The once entertaining idea of a futuristic ‘smart house’ is now a modern norm in the design of new family homes. Automatic responses to homeowners’ needs and sustainable processes built into the fabric of the home are just part of this contemporary design model. These factors have now been reimagined and edified in Holland by the internationally acclaimed firm UNStudio, led by its founder Ben van Berkel.

WIND House

Responsible for such high profile projects as the Mercedes-Benz Museum in Germany and the Theatre De Stoep in the Netherlands, UNStudio applies its expertise in architecture, urban development and infrastructural design to create contextually responsive projects that are driven by a strong understanding of new and automatically driven technologies, as well as naturally-driven design principles.

WIND House

What this means for the design of the W.I.N.D House, located a short drive north of Amsterdam, is a 21st century response to the needs of a 21st century home.

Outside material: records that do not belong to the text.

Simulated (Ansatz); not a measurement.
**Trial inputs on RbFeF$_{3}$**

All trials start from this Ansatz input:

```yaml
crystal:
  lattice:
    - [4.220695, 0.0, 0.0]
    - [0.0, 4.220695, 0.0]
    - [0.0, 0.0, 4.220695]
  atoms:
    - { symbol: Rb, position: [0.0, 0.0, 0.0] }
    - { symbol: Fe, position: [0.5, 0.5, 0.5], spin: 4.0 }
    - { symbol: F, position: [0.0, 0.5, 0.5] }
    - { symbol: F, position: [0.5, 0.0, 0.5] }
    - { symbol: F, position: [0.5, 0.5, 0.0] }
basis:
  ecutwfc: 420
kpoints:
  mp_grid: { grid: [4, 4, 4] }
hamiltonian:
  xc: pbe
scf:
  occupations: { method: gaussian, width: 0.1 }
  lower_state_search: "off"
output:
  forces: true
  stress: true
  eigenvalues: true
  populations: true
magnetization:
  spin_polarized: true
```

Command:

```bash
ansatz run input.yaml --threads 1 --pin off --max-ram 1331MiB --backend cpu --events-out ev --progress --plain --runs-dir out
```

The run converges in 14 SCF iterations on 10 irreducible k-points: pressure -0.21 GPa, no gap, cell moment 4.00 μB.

“A challenge in the design of today’s single family home,” van Berkel says, “is a response that accurately reflects the degrees of flexibility, sustainability and automation required by the residents, and the incorporation of these into the overall concept of the design.”

This has been achieved by giving a considered response to the W.I.N.D House’s location and its needs for a modern, automated system for regulating and controlling its various electrical and environmental processes.

WIND House

Located on the outskirts of a Dutch village close to the North Sea, with a site that features an open rural landscape, as well as a sheltered woodland area, the design of the house sees the more intimate living areas nestled by these woods at the rear, while the placement of the living and entertainment areas at the front serves to monopolise on the expansive view of the polder landscape outside.

The idea of flexibility has been addressed via the design’s use of a flower-petal shape, enabling a varied and unrestrained use of the home’s many spaces.

The separate façades, four in total, curve inwardly to meet each other, creating four petal-like wings. Crossing at the heart of the building, these curving recesses are visually connected through their view lines and so maintain the wholeness and rigidity of a singular building, while allowing for a malleable use of the home.

WIND House

As a result of these connected view lines, the outside has been brought inside throughout the building, creating a parallel connection within the house between not just the individual ‘pods’, but also their relationship with the outside landscape. For example, while a centrifugal split-level principle underpins the design of the back and front areas, the staircase then acts to join these two as the central spine of the building. This concept is then visually supported by the flow of light and landscape created by the design’s fenestration.

WIND House

WIND House

Sustainability and automation is reflected by the design’s organic inspirations, as the central air and water heat pump, complete with waste heat recovery, both warms and cools depending on the building’s needs. Energy is absorbed by solar panels on the roof, and this is all controlled by either a central touch-screen or decentralised devices for particular rooms.

Tinted, fully-glazed windows allow light in without overheating the home, with natural clay stucco lining the walls and ceilings, to aid in the circulation of air and evaporation of heat.

WIND house 1

In whatever ways the building is used and furnished, its reliance on naturally formed shapes and processes for its design makes sure that both light as well as lines of sight go uninterrupted as agents in the connection of the building’s four separate spaces to form a whole, automatically-functioning family home.